Joan Mitchell, Paintings and Pastels 1973 to 1983

Lennon, Weinberg, Inc.
514 West 25th Street, 212-941-0012
Chelsea
May 3 - June 21, 2008
Web Site


Joan Mitchell was a gifted painter. In her primary medium of oil paint, she created powerful and unforgettable works. Her paintings project an impressive physical energy and at monumental scale demonstrate the full measure of her ambitious goals. But oil paint was not her only medium; in addition to exploring etching and lithography, Mitchell embraced the medium of pastel and created a substantial body of work. This exhibition surveys her work in both paint and pastel between 1973 and 1983, a decade bracketed by two major cycles of paintings. During these years, a dynamic interaction between her paintings and pastels becomes increasingly apparent.

The exhibition will include nearly thirty works in both mediums. The paintings and drawings from the early and mid-1970s are atmospheric, and among them are two of the works in which Mitchell developed a composition in relation to a poem typed on the sheet of paper. During the next several years, she introduced an emphatic vertical mark into both pastels and paintings. In the exhibition are three pastels and one painting from the series titled Tilleuls, a group of works named for a mature and impressive linden tree that crowned the terrace of her home in the country outside of Paris. A brilliant yellow floats above hovering bands of blue in a large Untitled pastel from 1979.

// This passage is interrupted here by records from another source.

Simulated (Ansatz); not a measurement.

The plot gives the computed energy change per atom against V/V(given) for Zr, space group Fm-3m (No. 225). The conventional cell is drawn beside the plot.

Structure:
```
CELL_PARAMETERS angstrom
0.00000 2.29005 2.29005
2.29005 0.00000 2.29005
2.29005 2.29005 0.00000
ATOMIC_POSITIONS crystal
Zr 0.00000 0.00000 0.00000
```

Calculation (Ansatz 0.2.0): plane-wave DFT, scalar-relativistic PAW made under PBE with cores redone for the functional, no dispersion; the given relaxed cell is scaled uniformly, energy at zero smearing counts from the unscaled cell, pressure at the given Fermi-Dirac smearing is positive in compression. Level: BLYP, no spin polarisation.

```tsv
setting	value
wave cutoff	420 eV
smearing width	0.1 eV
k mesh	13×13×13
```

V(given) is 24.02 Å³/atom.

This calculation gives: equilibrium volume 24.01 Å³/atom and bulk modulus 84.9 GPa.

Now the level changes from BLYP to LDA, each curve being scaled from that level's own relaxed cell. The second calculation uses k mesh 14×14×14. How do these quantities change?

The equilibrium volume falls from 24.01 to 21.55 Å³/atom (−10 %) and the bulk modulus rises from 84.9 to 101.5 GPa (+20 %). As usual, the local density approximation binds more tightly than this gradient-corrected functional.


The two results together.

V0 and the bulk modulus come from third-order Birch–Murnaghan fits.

In 1982, Mitchell produced a greater than usual number of small-scale paintings. A close look at the paintings of this period strongly suggests that she was seeking to achieve in oil paint a kind of light that resulted from bold juxtapositions of pastel pigments. The unprecedented and challenging color combinations of several series of paintings she titled Gently, Merrily and Petit Matin – green and orange, magenta and green, red and orange, yellow and pink – reflect the influence of her work in pastel. One of the six large paintings made that year is Buckwheat. Mitchell juxtaposed the heat of cadmium colors against cool cobalt and flashes of cerulean blue and established a shimmering radiance that clearly evokes her admiration for Van Gogh, and is titled in reference to his paintings of wheat fields.

This is the third exhibition of Joan Mitchell at Lennon, Weinberg. The most recent took place in 2002 at the time of the important retrospective exhibition of her work at the Whitney Museum. An illustrated catalog is available.